A plea for simpler FP

Software development is a terribly young industry in comparison to other similar fields like engineering and architecture. In so many ways, we have no idea what we're doing; we can't even agree on basic methodological issues, let alone more complex questions, and we've got almost zero empirical evidence – even meaningful case-studies, let alone proper scientific studies with decent sample sizes and good design – one way or the other for most practical debates (memory safety and static types are really the only things we have empirical evidence in favor of).

Meanwhile the theoretical/academic branch most related to our industry, computer science, has almost totally left us to our own devices to climb the ladder of Platonic abstraction toward ever more pure and simple mathematics, and while concrete instantiations of those abstractions do regularly show up in everyday code, understanding the most abstract category a common thing belongs to is rarely practically useful in everyday life. More generally, the field just seems mostly concerned with problems different from those of day-to-day construction of good software people actually use, such as computability, models of computation, mathematical proofs, and so on. Most academics in computer science aren't even concerned with thinking about how to write software that runs consistently, interacts with users and the external world, has to adapt to unclear or dynamic requirements, or design programming languages in terms of holistic systems of software, practice, and people, preferring to work on software that runs once, with a given set of static inputs, and produces a final output, or never even runs at all.

Even the academic discipline that might come closest to finding something like real engineering practice for software development, formal methods, has tradeoffs that make it impractical or hard to accept for practical programmers (in fact, I'd argue, serious methodological flaws as well).

This has led to the software development industry, desperate for some guidance as to how to approach building software, to fall under the sway of an endless parade of absurd fashions, each pitched in breathless terms as the solution to having reliable, maintainable code, avoiding errors, delivering software on time, and a million and sundry other things. Each of these fashions had some good points – a kernel of truth – but because their ideas were applied dogmatically, their prescriptions treated as sacred, their doctrines treated as fixed ideas, they became more harmful than helpful.

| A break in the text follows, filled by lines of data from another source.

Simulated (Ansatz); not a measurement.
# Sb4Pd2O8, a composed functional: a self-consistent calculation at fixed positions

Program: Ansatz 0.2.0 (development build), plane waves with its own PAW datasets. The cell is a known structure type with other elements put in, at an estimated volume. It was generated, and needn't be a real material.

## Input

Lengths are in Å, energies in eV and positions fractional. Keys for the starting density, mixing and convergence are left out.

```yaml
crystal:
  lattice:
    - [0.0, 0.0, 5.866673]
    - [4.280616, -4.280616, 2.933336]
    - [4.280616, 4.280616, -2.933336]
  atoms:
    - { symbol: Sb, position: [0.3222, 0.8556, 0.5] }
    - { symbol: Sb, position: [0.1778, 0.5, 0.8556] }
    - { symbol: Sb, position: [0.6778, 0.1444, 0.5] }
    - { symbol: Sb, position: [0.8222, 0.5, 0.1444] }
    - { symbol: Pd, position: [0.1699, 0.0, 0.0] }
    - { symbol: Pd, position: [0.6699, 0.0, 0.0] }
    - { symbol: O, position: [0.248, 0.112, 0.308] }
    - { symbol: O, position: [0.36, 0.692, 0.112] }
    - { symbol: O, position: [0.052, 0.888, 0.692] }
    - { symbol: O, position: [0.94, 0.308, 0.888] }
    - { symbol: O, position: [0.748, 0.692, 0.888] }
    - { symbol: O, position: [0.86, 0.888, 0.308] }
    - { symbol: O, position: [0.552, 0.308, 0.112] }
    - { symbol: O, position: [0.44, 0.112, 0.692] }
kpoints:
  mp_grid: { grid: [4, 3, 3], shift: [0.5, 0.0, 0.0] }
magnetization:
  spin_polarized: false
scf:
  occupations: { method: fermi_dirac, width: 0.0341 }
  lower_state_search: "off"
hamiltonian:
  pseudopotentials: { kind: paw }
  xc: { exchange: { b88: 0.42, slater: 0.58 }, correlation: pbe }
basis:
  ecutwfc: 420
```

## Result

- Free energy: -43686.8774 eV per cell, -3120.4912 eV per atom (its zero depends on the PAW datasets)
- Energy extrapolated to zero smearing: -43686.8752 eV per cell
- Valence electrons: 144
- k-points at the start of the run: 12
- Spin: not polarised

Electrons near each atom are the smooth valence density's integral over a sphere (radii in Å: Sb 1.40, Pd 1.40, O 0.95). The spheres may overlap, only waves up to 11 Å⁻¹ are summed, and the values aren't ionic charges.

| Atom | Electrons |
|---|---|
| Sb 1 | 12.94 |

Among all of these, Object-Oriented Programming has probably been the most devastating. The OOP craze had a few crucial features:

  1. It was embraced with religious fervor, an ever growing set of hard-line activists pushing it as the ultimate sacred law and the secret to good software. Anyone who didn't agree was ridiculed as stupid or blind. Eventually, the industry at large was convinced, and OOP ruled as an iron-fisted god-king over the industry, its sacred laws absolute and incontrovertible, taught in schools, written into textbooks and required by managers, specifications, and even regulations.
  2. Its solutions were applied like violence: more was always the answer. If you found it awkward, unwieldy, or ran into problems with its abstractions, either it was because you didn't understand it, or because you weren't using it right, or because you simply hadn't done enough of it and you needed to use more. Escape hatches were non-existent, or treated as Satanic anathema if they did.
  3. It focused on modelling your domain, and the behavior of your program, through restricting you to a highly limited set of concepts that didn't necessarily map easily onto the most natural mental model of all problems or domains. It was this restriction of your applied ontology to this tiny set of entities that was supposed to bring all the benefits; somehow, sucking concepts and reality through this thin straw would prevent errors.
  4. As a result of point (2), in an attempt to achieve things that would have been trivial had point (3) not also been the case, ever more complex and abstract constructs, known as design patterns, were created to compensate. Whole books were written about them. Often there would be claims that using these design patterns, instead of the more direct constructs other languages or methodologies used (such as procedures, first class functions, multiple dispatch, even careful usage of multiple inheritance, to name a few) to express the same concepts, was beneficial in some way, but whatever benefits could be had were vastly outweighed by the added complexity and abstraction.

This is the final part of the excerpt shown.